Vienna – Berlin. The Art of Two Cities

As early as the late nineteenth century, both Berlin and Vienna were considered as rising metropolises. Nevertheless they have always, to the very present, represented divergent models of identification and different cultural self-concepts. Whereas the mutual exchange between the two cosmopolitan cities has already been intensively explored in terms of literature, theatre, and music, the juxtaposition of developments in the visual art and an analysis of their correlations constitute a blind spot. From an art historical perspective, they have merely been recognised in the form of individual biographic studies.

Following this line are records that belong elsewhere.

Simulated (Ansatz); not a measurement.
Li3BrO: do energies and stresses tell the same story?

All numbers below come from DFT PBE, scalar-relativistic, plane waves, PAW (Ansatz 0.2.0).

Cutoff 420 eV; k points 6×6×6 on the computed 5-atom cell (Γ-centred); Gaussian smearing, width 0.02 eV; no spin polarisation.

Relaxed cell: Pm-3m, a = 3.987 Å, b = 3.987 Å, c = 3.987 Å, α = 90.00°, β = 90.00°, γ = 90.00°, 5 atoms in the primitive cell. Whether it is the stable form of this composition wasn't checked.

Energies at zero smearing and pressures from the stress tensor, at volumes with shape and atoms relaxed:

Spanning the period from the early twentieth century to the interwar years, Vienna – Berlin. The Art of Two Cities, organised in cooperation between the Österreichische Galerie Belvedere and the Berlinische Galerie, is the first exhibition to be devoted to artistic parallels, differences, and interactions between the two cities.
On the one hand, there is Berlin, a vast metropolis without a grown centre that almost gives an American impression; Vienna, on the other hand, the city of operettas, is determined by Baroque form and primarily associated with Decadence. Whereas Vienna was the capital of a venerable monarchy, Berlin was forced to establish itself as the new centre of power against pluralistic tendencies in the German Empire. Accordingly, the visual arts in Berlin evolved as a means of propaganda either promoting the Prussian pursuit of hegemony or in opposition to it.
It was different in Vienna, where the Habsburg monarchy allowed avant-gardist cultural ambitions, which were supported by the liberal bourgeoisie, to unfold. “Whereas the Berlin Secession, first of all, had to fight for artistic freedoms, the Vienna Secession could rely on the support of the upper classes, whose members largely financed the Vienna Secession’s magnificent building,” says Agnes Husslein-Arco, Director of the Belvedere.
“The attitude of the Berlin avant-garde, oppositional throughout, is reflected by the fact that the Berlin Secession took a hostile stance towards the young Expressionists, while in Vienna Gustav Klimt promoted such young artists as Oskar Kokoschka, Egon Schiele, and Max Oppenheimer like a father figure,” exhibition curator Alexander Klee points out.
The exhibition concept is based on the collections of the two collaborating museums and harks back to the idea with which the Modern Gallery, today’s Belvedere, was founded: the documentation of Austrian art, its international relations and connections. The relationships, similarities, and differences between the Secessionist movements of the two cities, launched shortly after each other, constitute the points of departure of Vienna – Berlin. The importance of the decorative arts and of form in general for the Vienna Secession is illustrated by the works of Josef Hoffmann, while works by Eugen Spiro and Max Liebermann demonstrate the orientation of the Berlin Secession on French Impressionism.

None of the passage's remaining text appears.